They Must Be Architects

Thursday 6 March 2008

Update! Alan Dempsey, one of the architects, has written in with a link to his informative team blog, which documents the history and progress of the Pavilion. Check the archives for the background on how the structure is designed and built.

Just around the corner from where I work there’s a strange construction going up in Bedford Square. At the moment, it resembles a temporary albeit stylish stage: the deck on the scaffold helps this impression. There were a few placards on the fencing explaining a little about the project, but not much too helpful. Some of the workers would occasionally stop and chat to curious passersby.
Its location in a square on the edge of a park suggests that it’s a piece of public sculpture, but its structure makes it look like architecture. A bit of googling of the names on the placard yielded this website, and it immediately becomes clear that it’s architecture.

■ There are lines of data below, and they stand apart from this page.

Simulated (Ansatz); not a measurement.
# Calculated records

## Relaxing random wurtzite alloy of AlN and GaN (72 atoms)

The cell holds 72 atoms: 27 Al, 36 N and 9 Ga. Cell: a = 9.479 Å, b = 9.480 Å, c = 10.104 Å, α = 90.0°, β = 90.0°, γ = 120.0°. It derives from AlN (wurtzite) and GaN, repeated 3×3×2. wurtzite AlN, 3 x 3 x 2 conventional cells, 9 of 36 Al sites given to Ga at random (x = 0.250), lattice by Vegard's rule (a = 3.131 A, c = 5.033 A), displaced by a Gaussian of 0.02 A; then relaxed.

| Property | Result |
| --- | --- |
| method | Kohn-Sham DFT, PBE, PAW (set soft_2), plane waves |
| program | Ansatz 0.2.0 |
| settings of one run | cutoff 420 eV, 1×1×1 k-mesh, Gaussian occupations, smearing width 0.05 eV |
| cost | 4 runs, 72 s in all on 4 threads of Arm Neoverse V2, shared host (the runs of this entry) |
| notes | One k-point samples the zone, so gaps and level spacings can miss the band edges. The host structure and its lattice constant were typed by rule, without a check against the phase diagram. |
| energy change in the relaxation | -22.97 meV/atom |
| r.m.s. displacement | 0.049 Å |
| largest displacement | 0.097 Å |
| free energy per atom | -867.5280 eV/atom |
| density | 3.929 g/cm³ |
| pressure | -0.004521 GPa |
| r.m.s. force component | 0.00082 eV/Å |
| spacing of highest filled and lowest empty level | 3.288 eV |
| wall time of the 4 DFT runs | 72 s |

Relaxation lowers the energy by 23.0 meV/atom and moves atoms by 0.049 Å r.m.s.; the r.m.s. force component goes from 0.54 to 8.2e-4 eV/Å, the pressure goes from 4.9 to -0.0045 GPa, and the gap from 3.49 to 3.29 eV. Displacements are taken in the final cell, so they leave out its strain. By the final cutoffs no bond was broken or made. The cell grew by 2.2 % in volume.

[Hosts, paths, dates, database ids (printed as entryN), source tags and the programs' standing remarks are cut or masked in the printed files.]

First giveaway: the entire site is done in Flash, so the site is hard to read and navigate, overly fiddly, and impossible to quote whatever information the designers wanted to impart in the first place. Of course, plenty of art websites use too much (i.e. some) Flash, but they usually have some scraps of helpful information on them, or at least have a section in which they try to justify their existences. On this particular site, though, there is a complete lack of interest in explaining itself to the world. This is the second clue that this thing is about architecture.
According to the website, the construction is called either the DRL TEN Pavilion, the DRL.TEN Pavilion, or the AADRL TEN Pavilion, depending on which part of the screen you click. TEN may or may not be capitalised. There is no evident explanation as to what an AADRL is, nor of what if any function the Pavilion has. There seems to be an exhibition connected to the Pavilion, which has already opened, but there’s no information on what it’s about or where it is.

The Pavilion itself is announced as opening on 13 March. Judging from the state of the worksite it’s going to be a close thing.